Marcus Ulpius Traianus, or Trajan to his English friends, was one of Edward Gibbons’ Five Good Emperors, all others having done more harm than good to the Empire. Trajan is not only known for being a Good Emperor, embellishing Rome with a Forum, a market and his self-named Column, but he also took the Roman Empire to its greatest geographical stretch by the end of his reign in 117.

Archeology Museum covers the remains of the Roman baths at Xanten
Archeology Museum covers the remains of the Roman baths at Xanten

The Colonia at Xanten was very much on the limes  – the name that classicists traditionally have used for the fortified border of the Roman Empire, but wikipedia says that this use of limes is all wrong: the Romans themselves are supposed to have called it the Munimentum Traiani, or Trajan’s Bulwark – I’m quite happy to go with that too, as it fits nicely with Trajan’s colony on the Rhine!

Excavated central heating system at Xanten
Excavated central heating system at Xanten

But whatever the politically correct name of the limes on the Rhine may be, its remains are getting ever more attention. German paper Die Welt reported recently that the adjacent countries and regions are nominating the whole stretch, from Remagen (famous with WW2 movie fans) down to where the Rhine meets the North Sea at Katwijk, as a Unesco World Heritage site.
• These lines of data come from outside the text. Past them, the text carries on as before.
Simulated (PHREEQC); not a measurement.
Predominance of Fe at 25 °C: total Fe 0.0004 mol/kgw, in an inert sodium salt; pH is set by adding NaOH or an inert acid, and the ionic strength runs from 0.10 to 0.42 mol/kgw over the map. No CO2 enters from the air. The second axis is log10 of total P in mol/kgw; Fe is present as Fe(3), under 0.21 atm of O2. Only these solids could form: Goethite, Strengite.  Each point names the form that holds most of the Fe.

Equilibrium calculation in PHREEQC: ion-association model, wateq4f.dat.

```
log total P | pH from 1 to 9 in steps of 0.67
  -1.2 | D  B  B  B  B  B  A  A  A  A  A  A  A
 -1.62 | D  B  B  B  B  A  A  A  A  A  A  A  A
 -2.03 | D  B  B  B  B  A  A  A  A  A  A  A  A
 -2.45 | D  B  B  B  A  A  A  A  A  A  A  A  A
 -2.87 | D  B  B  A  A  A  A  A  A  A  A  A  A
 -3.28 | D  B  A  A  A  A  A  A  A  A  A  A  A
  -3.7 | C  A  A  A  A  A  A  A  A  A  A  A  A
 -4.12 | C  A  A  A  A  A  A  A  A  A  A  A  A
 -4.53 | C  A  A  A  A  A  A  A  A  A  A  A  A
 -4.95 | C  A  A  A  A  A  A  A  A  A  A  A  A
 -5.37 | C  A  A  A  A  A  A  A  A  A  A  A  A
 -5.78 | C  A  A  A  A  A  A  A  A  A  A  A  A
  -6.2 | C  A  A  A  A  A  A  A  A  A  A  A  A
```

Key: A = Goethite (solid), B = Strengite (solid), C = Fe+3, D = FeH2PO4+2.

I’d be very happy if that happened – as a boy I lived in Wageningen, on the banks of the Rhine, which once was thought to have been the Roman army camp Vada, and our Dutch house is in Oegstgeest, also on the limes and close to where the northernmost branch of the Rhine flows down to the sea. Living right on this historical frontier always made a great impression on me, and I’d love this heritage to get the recognition and publicity it deserves.